The brand claims it’s about more than just filler.
Fast food is an unlikely industry to help save the planet, but Sonic recently announced it wants to try to do its part. The 3,500-plus-location burger chain is adding a mushroom burger – not a burger topped with mushrooms, or a burger patty swapped for a portobello, but a burger where the patty is blended with mushrooms to help reduce beef consumption – joining the growing “Blended Burger” initiative.
Originally conceived by the Mushroom Council, an industry trade group, the Blended Burger project suggests that by blending beef patties to include about 25 to 30 percent of mushroom, chefs can offer a burger option that is both healthier and better for the environment without sacrificing taste. Deemed more than just a mushroom marketing ploy, the concept has seen support from Menus of Change, a collaboration between The Culinary Institute of America and Harvard T.H. Chan School of Public Health that seeks to push “healthy, sustainable, delicious food choices,” and the James Beard Foundation. A number of high-profile chefs have given these beef-mushroom blend burgers a try, as well as some colleges and universities, but Sonic will be the first fast food chain to test out a “blended burger” on its menu.
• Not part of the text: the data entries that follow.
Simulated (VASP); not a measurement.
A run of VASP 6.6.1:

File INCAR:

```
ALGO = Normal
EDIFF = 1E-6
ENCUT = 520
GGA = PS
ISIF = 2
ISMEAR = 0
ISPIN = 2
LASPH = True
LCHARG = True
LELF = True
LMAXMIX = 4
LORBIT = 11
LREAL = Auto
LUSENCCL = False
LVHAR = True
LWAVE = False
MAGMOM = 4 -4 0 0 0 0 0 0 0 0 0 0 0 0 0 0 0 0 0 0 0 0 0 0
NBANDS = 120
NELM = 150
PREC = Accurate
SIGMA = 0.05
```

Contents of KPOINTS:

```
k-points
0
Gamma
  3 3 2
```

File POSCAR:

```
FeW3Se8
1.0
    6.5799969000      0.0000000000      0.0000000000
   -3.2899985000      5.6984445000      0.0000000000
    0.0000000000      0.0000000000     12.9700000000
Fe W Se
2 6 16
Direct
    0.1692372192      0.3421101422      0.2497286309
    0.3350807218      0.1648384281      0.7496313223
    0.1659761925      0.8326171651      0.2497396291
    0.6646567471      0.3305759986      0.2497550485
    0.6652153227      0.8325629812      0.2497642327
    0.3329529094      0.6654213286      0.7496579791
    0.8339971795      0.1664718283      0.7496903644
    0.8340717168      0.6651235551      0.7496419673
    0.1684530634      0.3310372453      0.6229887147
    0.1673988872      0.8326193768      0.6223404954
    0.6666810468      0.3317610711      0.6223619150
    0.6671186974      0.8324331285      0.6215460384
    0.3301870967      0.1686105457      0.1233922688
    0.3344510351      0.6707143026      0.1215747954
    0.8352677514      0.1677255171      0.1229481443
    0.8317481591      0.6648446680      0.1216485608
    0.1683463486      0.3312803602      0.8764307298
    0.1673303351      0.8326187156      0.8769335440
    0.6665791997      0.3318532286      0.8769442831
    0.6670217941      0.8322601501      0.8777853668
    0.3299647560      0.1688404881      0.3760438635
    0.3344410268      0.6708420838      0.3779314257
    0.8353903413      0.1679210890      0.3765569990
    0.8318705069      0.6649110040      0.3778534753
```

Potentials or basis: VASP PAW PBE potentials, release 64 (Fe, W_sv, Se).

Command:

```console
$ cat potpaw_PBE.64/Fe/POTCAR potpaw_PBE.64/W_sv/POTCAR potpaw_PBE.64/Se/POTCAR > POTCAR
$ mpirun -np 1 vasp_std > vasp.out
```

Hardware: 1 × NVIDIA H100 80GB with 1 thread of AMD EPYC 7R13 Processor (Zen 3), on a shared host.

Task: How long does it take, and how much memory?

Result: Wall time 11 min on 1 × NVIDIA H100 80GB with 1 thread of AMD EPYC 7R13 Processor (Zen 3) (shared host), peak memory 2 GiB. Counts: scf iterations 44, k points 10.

The chain has dubbed their take the “Sonic Slinger” and plans to test the new burger, which is somewhere between slider and a full-sized patty, in several markets for 60 days starting at the end of August. Scott Uehlein, Sonic’s vice president of product innovation and development, told Nation’s Restaurant News that the initial response with focus groups has been one of “disbelief” and “excitement.” “My hope is that a year from now we’ll be standing here talking about a national rollout,” he was quoted as saying.
Interestingly, despite this blend being touted for its health and environmental benefits, Sonic doesn’t plan to use that in its Slinger marketing. Instead, advertising for the burger, which will be pushed as a premium steakhouse-style option, will focus on taste. Convincing people to eat healthier without them knowing it? That could be the most novel idea of this whole plan.